Securitisation specialists urge last-minute changes to Basel II

The securitisation industry is keeping the pressure on in the hope of some last-minute fine-tuning of the new Basel Accord, due for completion in mid-2004.

The Basel Committee announced its planned changes to the new Accord’s treatment of securitisation at the end of January.

The European Securitisation Forum (ESF) and the American Securitisation Forum (ASF), both part of the Bond Market Association, have been at the forefront of the securitisation industry’s lobbying effort on Basel-related issues. The announced changes from the Basel Committee come as a result of the ESF and ASF’s intensive work to put securitisation on a more even footing with other asset classes.

“It is evident that they [the Basel Committee] have been listening,” says Leon Dadoun, member of the ESF and ASF’s legal, regulatory and capital committees, and a managing director at CIBC World Markets. “At the start of the process there were some hurdles, many of which had to do with properly defining securitisation in relation to other kinds of credit risk.”

Dadoun adds: “In any standard-setting process there is a conceptual stage, an application stage, and a fine-tuning and calibration stage, which is where we are now. We wanted a neutral approach to securitisation, for there to be capital charges commensurate with risk, but no regulatory incentives or disincentives for doing securitisations.”

One big change set out by the committee is to use an internal assessment approach (IAA) for banks’ exposure to asset-backed commercial paper (ABCP) conduits, based on banks’ own methodologies, in lieu of the supervisory formula approach. The committee has outlined the prerequisites to be able to apply IAA and now those need to be clarified, says Dadoun.

“ABCP is a huge business. It will continue to flourish, notwithstanding the introduction of capital charges to liquidity facilities. The reason we couldn’t use the supervisory formula for all unrated exposures was because when assets are purchased by ABCP conduits, they are often from third parties, and getting the detailed information necessary for the supervisory formula is hit or miss,” says Dadoun.

Sore point

While the introduction of the internal assessment approach is a huge step for the ABCP business, the 100% credit conversion on liquidity facilities is a sore point. Currently, ABCPs do not have to hold any capital against liquidity facilities for ABCPs.

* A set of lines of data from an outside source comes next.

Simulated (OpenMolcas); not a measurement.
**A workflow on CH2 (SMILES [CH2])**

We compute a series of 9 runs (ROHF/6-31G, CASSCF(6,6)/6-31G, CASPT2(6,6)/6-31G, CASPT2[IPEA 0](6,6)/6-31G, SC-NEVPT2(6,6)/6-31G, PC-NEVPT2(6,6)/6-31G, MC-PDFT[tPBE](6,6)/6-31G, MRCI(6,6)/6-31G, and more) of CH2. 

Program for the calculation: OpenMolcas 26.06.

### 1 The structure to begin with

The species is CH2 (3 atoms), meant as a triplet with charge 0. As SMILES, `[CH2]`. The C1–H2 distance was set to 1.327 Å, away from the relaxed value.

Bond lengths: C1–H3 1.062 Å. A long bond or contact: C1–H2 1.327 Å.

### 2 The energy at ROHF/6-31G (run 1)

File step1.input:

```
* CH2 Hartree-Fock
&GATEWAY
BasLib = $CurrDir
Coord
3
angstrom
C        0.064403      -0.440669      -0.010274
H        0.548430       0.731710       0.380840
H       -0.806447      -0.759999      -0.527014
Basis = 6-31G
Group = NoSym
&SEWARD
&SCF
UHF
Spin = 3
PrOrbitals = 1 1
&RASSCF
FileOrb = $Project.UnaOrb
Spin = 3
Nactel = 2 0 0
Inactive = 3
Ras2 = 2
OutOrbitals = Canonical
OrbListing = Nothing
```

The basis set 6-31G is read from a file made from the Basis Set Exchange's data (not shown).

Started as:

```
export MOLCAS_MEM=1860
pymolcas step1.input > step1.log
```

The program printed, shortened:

Another pleasant surprise was that the new ratings-based approach to risk weighting for securitisation has eliminated the originator-held weightings. Previously, Basel II had different risk weightings depending on whether an asset was held by the originator or an investor.

Some weightings for the ratings-based approach have been lowered but, significantly, the 7% floor for triple-A tranches remains. Dadoun says the ESF and the ASF are providing the committee with extra data to make a case for lowering the floor. To date, the committee has been reluctant to lower the 7% floor as there was not enough historical loss data for triple-A tranches.

There is also concern that junior granular tranches still have the same risk weightings as their non-granular counterparts. The committee has made a differentiation between the risk weightings’ granular and non-granular tranches on the senior level.

“Under the current proposal, the risk weighting for granular and non-granular tranches rated at and below BBB– is the same,” says Birgit Specht, head of securitisation research at Dresdner Kleinwort Wasserstein.

However, Specht says there is a significant difference in ratings migration between granular and non-granular pools. While tranches of non-granular pools have experienced sometimes severe downgrades in the past, those of granular pools have almost exclusively seen upgrades. This has also been reflected in spreads. Treating them in the same way could lead to similar arbitrage as seen in the past, where a 100% risk weighting for corporate risk regardless of its rating led banks to invest in higher yielding, riskier assets.

Another item on the agenda will be to add triple-A tranches to risk weights for senior tranches, as for synthetic deals there is a super senior tranche. “We want all triple-As to qualify for the lowest risk weights whether or not the tranche is senior. If not, subordinated synthetic triple-As would be penalised,” says Dadoun.

With the committee indicating that it intends to meet the mid-2004 deadline for presenting the completion of the Accord, the securitisation industry will have to act quickly to have its demands met.